H43E-1538
Weekly Water Stress Monitoring in a Savannah Environment using a new Data Fusion Drought Index

Thursday, 17 December 2015
Poster Hall (Moscone South)
Mohammad Azmi1, Christoph Rudiger2 and Jeffrey P Walker2, (1)PhD candidate, Civil Engineering, Monash University, Melbourne, Australia, (2)Monash University, Melbourne, Australia
Abstract:
Due to the increasing pressure on water resources, water stress monitoring has become one of the most significant issues in water resources planning and management, especially during periods of extreme climate conditions. The present study compares the performance of four currently used data fusion based drought indices (DFDIs) to evaluate the weekly water stress at the Howard Springs OzFlux Tower in Northern Australia, covering a 3-year period from January 2011 to December 2013. In addition, a new DFDI has been developed and applied to address the individual shortcomings of the traditional indices. The proposed DFDI comprehensively considers all types of drought through a selection of indices and proxies associated with each drought type (water, vegetation etc). Here, weekly data from three different data sources (OzFlux Network, Asia-Pacific Water Monitor, and MODIS-Terra satellite) were utilized for the evaluations.

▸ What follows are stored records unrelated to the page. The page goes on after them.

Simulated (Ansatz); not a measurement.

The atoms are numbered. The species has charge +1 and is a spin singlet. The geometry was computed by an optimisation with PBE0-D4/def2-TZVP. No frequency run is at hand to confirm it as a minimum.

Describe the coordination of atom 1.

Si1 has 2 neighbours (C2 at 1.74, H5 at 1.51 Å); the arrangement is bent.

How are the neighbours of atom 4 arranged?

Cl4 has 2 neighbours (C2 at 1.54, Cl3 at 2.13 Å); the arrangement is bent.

To derive the new DFDI, an appropriate set of individual standardized drought indices (SDIs) was derived, that are categorized through an advanced clustering method. For two groups in which the clustered SDIs best reflected the water availability and vegetation conditions, the variables are aggregated based on an averaging between the standardized first principal components of three different multivariate methods of PCA, FA and ICA. Then, considering those aggregated indices as well as the classifications of months into dry/wet and active/non-active, the time series of the proposed DFDI is finalized. A comparison, employing the Spearman correlation coefficient, between the proposed index and the traditional data fusion based indices shows a range of correlations from 0.46 to 0.85. The results underline that the proposed index can be more reliable in compare to the previous indices, due to simultaneously relating hydro-meteorological and ecological concepts to define the actual water stress throughout the study area.